Even though I love having an indie press, Samhain was the reason why I decided to be a hybrid author. Even though I wasn’t able to get another book published with them–more so because I hardly write romance anymore–I was able to publish with other amazing companies like Mocha Memoirs Press and Purple Sword Publications. I also don’t believe in putting all of my eggs in one basket. Many financial advisors always tell their clients to diversify their portfolio, so that’s what I like to do with my writing business.
I don’t look at this as an end as much as I do a beginning. This is a chance for ex-Samhainers to really shine, so I hope for their sake they take full advantage of it. Self-publishing has really taken off to the point that the market is flooded. But at least, there’s a place where they can republish those books and perhaps make some pocket change from them. And even better, they get to keep almost all of it. Imagine that! They can get as much as 70% of the profits (if not more), depending upon where they publish and their price point. Again, imagine that!
Now, I understand why those authors might be bitter, too. After all, it also means they have to do all of the work for themselves. They definitely have to have new covers and market until they’re blue in the face. For those of us who are hybrids, that’s nothing new and probably why we’re less affected by Samhain’s closing. It’s a business. Period. That’s why I don’t feel like I’m losing a publisher as much as I’m gaining a new asset in my self-publishing portfolio. I’m cool with that.
So what does this mean for other e-pubs if the one of the biggest games in town is shutting its doors? Your guess is as good as mine. I’m sure some might want to snatch up those authors who have hit the NY Times and USA Today lists, but the rest of us are on our own. I’m sure there will be naysayers who’ll say, “Ha! You see? I knew they wouldn’t last.” Here’s a thought. If Samhain is “winding down”, which I interpret as trying to stay afloat before they head into shore, what’s going to happen to those publishers who don’t have NY Times bestsellers on their lists? How long are they going to last if they can’t meet the low price points of most self-published books? You can say what you want about the quality of those books, but the fact is self-publishing is chipping away at the traditional market. In some cases (i.e. Hugh Howey and Amanda Hocking), they’d already redefined it for themselves. I don’t know about anyone else, but it’s a good time to be self-published, whether the market is flooded or not. Still don’t believe me? Then take a look at Author Earnings for 2016. These numbers tell me that indie/self-publishing is a major contender for readers’ attentions.

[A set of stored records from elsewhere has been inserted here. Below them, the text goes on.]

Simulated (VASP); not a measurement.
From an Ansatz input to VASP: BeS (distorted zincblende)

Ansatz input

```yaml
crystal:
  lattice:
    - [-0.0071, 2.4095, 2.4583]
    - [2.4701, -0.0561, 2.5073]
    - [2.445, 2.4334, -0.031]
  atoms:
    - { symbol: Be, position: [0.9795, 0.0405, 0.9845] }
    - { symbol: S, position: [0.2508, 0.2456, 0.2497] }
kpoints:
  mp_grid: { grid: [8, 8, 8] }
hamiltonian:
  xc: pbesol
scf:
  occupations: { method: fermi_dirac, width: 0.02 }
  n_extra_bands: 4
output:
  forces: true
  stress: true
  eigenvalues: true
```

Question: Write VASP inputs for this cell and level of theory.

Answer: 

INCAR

Believe it or not, I’m not trying to sell anyone on self-publishing. Do whatever you want to do. But, I had a very wise author who is not only my friend, but a USA Today Bestseller talk me off the ledge that some authors are probably feeling right now. She was the one who talked to me about self-publishing, so I took a chance. I’m glad I did, too. Even though I haven’t made anything near “rock-star dollars”, I’m happy because my books are doing more than just collecting dust on my laptop.
I’m sure there are those who feel like the rug has been pulled out from underneath them. If so, then perhaps you need to make the best of those hardwood floor underneath. Everyone is too excitable in this business and I really hate the drama, the speculation, and the hate that things like this generate. Rather than shout at the rooftops about how unfair it is and feeling duped, authors needs to actually tend to their business. The business of writing and putting a plan in action to take care of their assets. Leave the emotions out of it. Better yet, leave that stuff for your next manuscript. The last thing a customer wants to see is an author whining about how their precious publisher abandoned them. Customers would rather see the results of your hard work.